I can't do this anymore. I am so scared I will be too afraid to pull the trigger but I am so done. I lost the one last thing I had to live for. I give up. I can't do this anymore.

Thank you for trying. It's kind to try.

You say your family won't care, who will find you dead on the floor? Who will clean your brains off the wall? The owner of the gun will surely be affected by this, and he'll live with this regret for the rest of his life. You'll inflict so much pain to those around you

my family cares about me. I don't care much about them. its sad that i will traumatize people, but i dont know that its enough tos top me. who knows. i'm a coward so i'll probably chicekn out.

Even if your family doesn't like you, you need to be the better person and prove that you can be a productive member of society, and that you're better than all of them. Wouldn't that be the sweeter revenge?

I can't. because i can't, and I'm not. I dont care about reenge. not doing this for revenge.

There is SO much to do in the world. So much to see. Travel. Read. Learn a new skill. You can literally travel through Europe on 15€ a day and experience an entire new world. If you don't have something to live for, then find something to live for

Some of us dont have 15 a day.

If you don't have something to live for, then find something to live for.

There isn't anything.

I'm no good at this, but there are people that can help.
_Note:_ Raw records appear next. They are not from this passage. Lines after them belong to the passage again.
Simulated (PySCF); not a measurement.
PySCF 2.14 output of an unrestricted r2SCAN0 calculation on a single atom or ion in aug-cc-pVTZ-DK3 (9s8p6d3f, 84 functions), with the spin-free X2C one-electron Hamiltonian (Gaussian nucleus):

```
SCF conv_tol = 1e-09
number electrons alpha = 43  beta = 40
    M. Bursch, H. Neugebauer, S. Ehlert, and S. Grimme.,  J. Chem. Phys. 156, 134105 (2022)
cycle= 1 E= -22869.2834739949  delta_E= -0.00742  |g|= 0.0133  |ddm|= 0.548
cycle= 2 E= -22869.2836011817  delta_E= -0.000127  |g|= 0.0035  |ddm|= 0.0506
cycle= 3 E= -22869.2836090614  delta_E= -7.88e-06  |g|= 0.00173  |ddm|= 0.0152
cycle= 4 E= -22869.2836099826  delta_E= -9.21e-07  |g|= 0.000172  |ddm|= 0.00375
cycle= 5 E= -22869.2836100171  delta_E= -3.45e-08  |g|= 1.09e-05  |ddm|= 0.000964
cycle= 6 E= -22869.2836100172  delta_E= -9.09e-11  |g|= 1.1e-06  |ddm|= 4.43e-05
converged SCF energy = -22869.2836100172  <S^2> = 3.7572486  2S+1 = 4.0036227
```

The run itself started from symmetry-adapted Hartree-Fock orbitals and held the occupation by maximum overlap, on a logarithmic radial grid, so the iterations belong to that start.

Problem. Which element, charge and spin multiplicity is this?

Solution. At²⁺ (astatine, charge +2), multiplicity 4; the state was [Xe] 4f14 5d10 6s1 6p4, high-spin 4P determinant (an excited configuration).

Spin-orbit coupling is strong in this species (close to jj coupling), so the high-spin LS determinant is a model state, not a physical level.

ther aren't. not for me. there is nothing anyone could say or do tht would change anything for me

Call a hotline, it's a Google search away

I have no interest in having the police show up at my house in an hour and throwing me in a squad car to take me to a psych ward and lock me up and drug me until I swear that i'm a good little boy and will be obedient and never do anything bad again.

There is nothign that can help. but thnk you. you are a nice person.

Thank you for triyng though. it was kind.